The father of a teenager struggles to keep things civil with her – just as he used to with her mother. Mariella Frostrup says the couple’s ‘emotional hangover’ is hurting everyone
The dilemma I don’t know what to do with my teenage daughter (she’s turning 18 this month). I left her mum five years ago, and moved into a flat close by. Since then she has not sent me a text or a card or anything on my birthday or at Christmas, never invited me to a birthday party or thanked me for gifts and money. Looking back through all the messages she has sent me, every single one has been either an angry tirade or a request for a lift. If I do everything she wants and give her a lift every time she wants it, she is at least indifferent, if not, she gets really angry. She has an older brother and it was difficult with him for a few years too, but we’ve been getting on better recently, and we’ve even gone to the pub a couple of times (at his suggestion). But I have seen zero progress with my daughter. She uses the same phrases as her mother when pointing out all my character flaws and I can’t help feeling that as she gets older, she is becoming more and more like her mother, which is bad news for our future relationship. I feel that I can do the right things every time and when I trip up once I undo all the good things immediately.

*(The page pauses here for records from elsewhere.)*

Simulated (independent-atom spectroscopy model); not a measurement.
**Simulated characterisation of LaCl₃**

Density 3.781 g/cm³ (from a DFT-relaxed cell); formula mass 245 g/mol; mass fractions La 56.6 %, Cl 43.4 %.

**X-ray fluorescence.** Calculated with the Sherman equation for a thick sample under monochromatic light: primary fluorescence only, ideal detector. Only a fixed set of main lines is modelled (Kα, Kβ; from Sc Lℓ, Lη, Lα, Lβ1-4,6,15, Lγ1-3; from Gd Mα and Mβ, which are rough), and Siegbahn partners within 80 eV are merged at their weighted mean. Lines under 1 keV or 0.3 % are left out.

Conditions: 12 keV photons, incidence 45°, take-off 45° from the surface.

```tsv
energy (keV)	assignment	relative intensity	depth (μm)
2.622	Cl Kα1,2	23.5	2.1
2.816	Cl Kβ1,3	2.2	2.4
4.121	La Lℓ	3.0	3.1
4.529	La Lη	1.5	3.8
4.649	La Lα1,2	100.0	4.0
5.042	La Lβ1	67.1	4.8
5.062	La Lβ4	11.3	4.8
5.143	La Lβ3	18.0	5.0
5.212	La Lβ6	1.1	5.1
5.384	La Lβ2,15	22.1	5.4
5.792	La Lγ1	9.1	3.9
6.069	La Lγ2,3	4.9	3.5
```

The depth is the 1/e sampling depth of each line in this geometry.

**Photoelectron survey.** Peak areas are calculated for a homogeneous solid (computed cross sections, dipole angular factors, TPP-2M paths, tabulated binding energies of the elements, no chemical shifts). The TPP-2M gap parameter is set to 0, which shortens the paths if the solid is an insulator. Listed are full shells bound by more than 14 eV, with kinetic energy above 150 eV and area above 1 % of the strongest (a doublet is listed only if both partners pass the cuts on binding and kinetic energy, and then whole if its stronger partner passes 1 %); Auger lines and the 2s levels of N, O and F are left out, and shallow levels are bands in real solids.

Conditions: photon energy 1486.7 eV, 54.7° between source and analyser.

Mariella replies Damned if you do, damned if you don’t! The clearest thing I can glean from your letter is that there are high levels of anger bubbling just beneath the surface. Despite the passage of years, it certainly doesn’t sound like yours is a break-up that’s been resolved but rather an event that continues to reverberate. The words we choose to use are always telling. As you describe it you “left” her mother, your daughter is “becoming more and more like her mother” and that’s “bad news” for your relationship. With so little love lost between you and your ex-wife, it’s small wonder your daughter remains so conflicted in her feelings toward you.